Subventions et des contributions :

Subvention ou bourse octroyée s'appliquant à plus d'un exercice financier. (2017-2018 à 2022-2023)

Despite the well-documented warming trend in Arctic climate and a corresponding increase in permafrost temperatures there remains tremendous uncertainty about the response of continuous permafrost systems to climate change. Several model-based studies suggest widespread terrain instability, melting and disappearance of permafrost, while recent field-based studies indicate that permafrost systems may be more resilient than modelling scenarios imply. Generalizations concerning permafrost response to climate change can result in errors in estimates of carbon flux, landscape change and infrastructure problems. There is an urgent need for empirical observation of heat and moisture fluxes for the active layer and the upper part of permafrost to better constrain modeling activities.
The primary goal of this research is to assess the vulnerability of key high Arctic permafrost systems to climate change by focusing on thermodynamic processes in the active layer and at the active layer permafrost interface.

Field sites on Ellesmere and Axel Heiberg Islands will include areas characterized by ice wedge systems, wetlands, and tundra landscapes underlain by ground ice.
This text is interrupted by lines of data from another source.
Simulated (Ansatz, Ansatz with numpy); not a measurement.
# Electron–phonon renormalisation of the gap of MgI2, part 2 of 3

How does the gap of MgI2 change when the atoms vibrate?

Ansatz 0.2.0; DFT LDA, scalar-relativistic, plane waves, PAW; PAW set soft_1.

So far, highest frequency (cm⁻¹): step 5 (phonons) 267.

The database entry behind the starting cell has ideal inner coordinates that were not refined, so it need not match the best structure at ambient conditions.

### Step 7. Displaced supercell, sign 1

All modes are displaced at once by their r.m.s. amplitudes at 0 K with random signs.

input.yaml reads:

Methods By making detailed measurements of boundary layer climate, surface temperature, temperatures, and mass and energy fluxes through the active layer and at the permafrost table coupled with observations on seasonal snow depth and distribution, vegetation, and local topographic changes for specific geo-ecosystems this research will contribute a better understanding about the dynamic relationship between climate inputs and permafrost response. By looking at permafrost as a complex adaptive system this study will identify various feedback processes that contribute to system resiliency and potential tipping points. It is well understood that once widespread thermokarst begins permafrost systems become highly unstable and the normal self regulating processes often require decades to re-establish a new equilibrium. By coupling measurements of CO 2 and CH 4 flux to these observations this study not only defines the thresholds of change but potential feedbacks to the climate system.

Applied research This study will assess the potential impact of changing active layer conditions on contaminated soils. There are many sites throughout the high Arctic of past and present fuel storage in steel drums that are notorious for leaking and fuel transfer processes that lead to spills. This study will assess the extent of residual contamination and potential remobilization of contaminants under scenarios of increased active layer depth and melting ground ice. This research involves the use of a wide range in research tools; in addition to site specific monitoring systems and subsurface mapping tools like GPR and Resistivity this research will use an unmanned aerial vehicle (UAV) to map small scale changes and identify thaw hotspots.